5.3 Option 3: It is due to Metalinguistic Beliefs About Causal Relations

Given what was said in the previous section, a third option presents itself. According to this alternative, when an expression E is associated with two different interpretations and a subject S believes them to be causally related, this will affect how S processes occurrences of E. It could be the case that S is unaware that two interpretations associated with an expression E1 are causally related and thus processes E1 like a mere homonym. It might also be the case that S wrongly believes that two causally unrelated interpretations associated with some expression E2 are related, which will lead S to process E2 differently than E1. Importantly, it is perfectly reasonable to suppose that our metalinguistic beliefs are capable of affecting processing but not necessarily representation. In sum, the proposal is as follows.

BELIEFS

An expression E is polysemous between two meanings, M1 and M2, for a subject S, if and only if (i) S regularly associates E with M1 and M2, (ii) M1 and M2 are distinct, and (iii) S believes that the use of E to express M1 in S’s linguistic community is causally related to S’s linguistic community’s use of E to express M2.Footnote 17

This option avoids the problems associated with Option 1 and Option 2. It does, however, raise an immediate question: How does Murphy process occurrences of ‘ear’ now when she has learned that the two alternative meanings are unrelated and supposedly no longer believes them to be? This is an empirical question that would require investigation, but if the same facilitation effects still occur, that is a problem for Option 3. To mend it, one might propose a view that combines Option 1 and Option 3. Because, maybe, people like Murphy who have believed that the two meanings associated with ‘ear’ were causally connected for so long have come to perceive the ears of corn and the ears of humans as similar, and that is something which might be hard to, so to speak, unsee. This would yield a characterization of polysemy along the following lines:

KNOWLEDGE AND BELIEFS

An expression E is polysemous between two meanings, M1 and M2, for a subject S, if and only if (i) S regularly associates E with M1 and M2, (ii) M1 and M2 are distinct, and (iii) S believes that the use of E to express M1 in S’s linguistic community is causally related to S’s linguistic community’s use of E to express M2 or S perceives the things denoted by M1 and M2 as similar.

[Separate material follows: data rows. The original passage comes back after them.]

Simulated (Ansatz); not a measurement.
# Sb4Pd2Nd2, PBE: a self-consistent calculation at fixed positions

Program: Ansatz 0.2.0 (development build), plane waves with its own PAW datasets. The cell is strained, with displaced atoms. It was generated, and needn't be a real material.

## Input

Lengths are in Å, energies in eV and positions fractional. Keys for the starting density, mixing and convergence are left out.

According to this alternative, what influences our judgments of relatedness and the way we process ambiguous expressions is our knowledge and our beliefs about the things ambiguous expressions can denote, as well as our beliefs about how meanings are related. This alternative keeps what was good about Option 1 but can also account for judgments of relatedness that stem from our beliefs about meaning relations. Thus, it is worthy of further attention in the literature.

5.4 The Continuum Puzzle Revisited

While these Non-Architectural Explanations avoid the original version of the continuum puzzle, one might worry whether the continuum puzzle does not arise again but in another form.Footnote 18 How do the alternatives proposed here explain why processing is facilitated in varying degrees?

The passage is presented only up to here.